Max’s Road

Letters to Businesses

Max showed no hesitation in telling corporations how to better run their businesses. Below is just a smattering of the many letters Max wrote dispensing business advice.

Whittaker letter

Whittaker letter

 


Max the Inventor

Max Gass had a creative imagination and over the course of his lifetime invented a number of devices and games. One of these he took all the way to patent—a toothbrush, which included a gum massager, a sterilization compartment, and a hollow handle for holding pellets of tooth cleaning powder. This design was patented in 1949.  

patent

patent

Max’s patent for a combined toothbrush and dentifrice holder

patent

patent

Other inventions described in his papers included a can-opener cleaning kit, a Roll-It-On glue stick, and a tilted invoice box. This last Max described in a letter to a Mr. David James, from whom he sought funding for several of his inventions:

“Where I work we have a metal box of six compartments (open in front) wherein go invoices of the orders. Sometimes an invoice falls out, occasioning delay and problems due to it’s becoming lost. I have often thought that if the same metal box could have the slots tilted downward at an angle, the invoices could not fall out even if the fan were going full force in the summer on a hot day.”

Both glue sticks and tilted invoice boxes are now available in any office supply store, although Max Gass himself was not able to carry these ideas all the way to patent and manufacture.

The games Max Gass invented are unique in that through them Max sought to convey values and improve society. A game show designed for television called Make Sense involved sayings broken into their component words. Various clues were given to a panel of players to help them reconstruct the sayings, working against each other and against the clock. As Max described the game, its purpose was “for entertainment and to promote learning by restating some wisdom that these times are sorely in need of.”

Another game, Moving Basketball was a permutation of the game of basketball. Max thought it was unfair that tall guys could stand in front of the basket and score easily while little guys couldn’t win. To make the game more fair, he designed a moving basket. `This involved an electronic arm, which moved the basket slowly in a half-circle, right to left, and back again. According to Max:

“Shooting at a moving object should modernize the game in an age when take-offs from earth to the moon have become commonplace. It should bring basketball up-to-date with a Space Age of projectiles launched from a moving Earth trying for a landing on other moving bodies in the Solar System. With this innovation, the game should be more of a challenge for six and seven- footers, and give some of their shorter competition a more even chance to win.”

Max’s hope was, that if he could find a backer and this invention took off, “The new game would be 50% owned by the public. 50% of the profits, after expenses, would go to rebuilding slums in big cities, and provide scholarships for needy youths.”

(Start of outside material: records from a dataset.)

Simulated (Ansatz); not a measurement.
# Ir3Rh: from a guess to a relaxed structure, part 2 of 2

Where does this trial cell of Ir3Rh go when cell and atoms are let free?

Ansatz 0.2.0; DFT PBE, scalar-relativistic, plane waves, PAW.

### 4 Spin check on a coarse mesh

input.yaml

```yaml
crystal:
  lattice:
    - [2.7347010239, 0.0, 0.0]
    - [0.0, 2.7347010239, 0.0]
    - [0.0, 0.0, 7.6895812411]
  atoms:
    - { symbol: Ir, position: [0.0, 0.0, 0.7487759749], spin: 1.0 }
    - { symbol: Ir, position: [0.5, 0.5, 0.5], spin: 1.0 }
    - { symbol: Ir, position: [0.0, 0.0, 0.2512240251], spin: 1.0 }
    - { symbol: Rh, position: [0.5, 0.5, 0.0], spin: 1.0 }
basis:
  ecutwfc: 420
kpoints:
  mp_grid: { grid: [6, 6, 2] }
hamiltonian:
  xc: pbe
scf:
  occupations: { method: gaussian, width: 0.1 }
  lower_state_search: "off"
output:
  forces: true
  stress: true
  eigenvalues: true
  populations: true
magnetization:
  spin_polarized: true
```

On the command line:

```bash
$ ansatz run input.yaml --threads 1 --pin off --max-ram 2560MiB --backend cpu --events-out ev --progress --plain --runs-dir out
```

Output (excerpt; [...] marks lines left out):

It is characteristic of Max Gass that his dream was never just to enhance his personal fortune, but always to contribute to society and bring inspiration and higher values to humanity.

Max did not just sit on his ideas, but carried on a brisk correspondence with patent attorneys, television executives, financiers, and the research and development depart­ments of major corporations, trying to find support, funding and a possible market.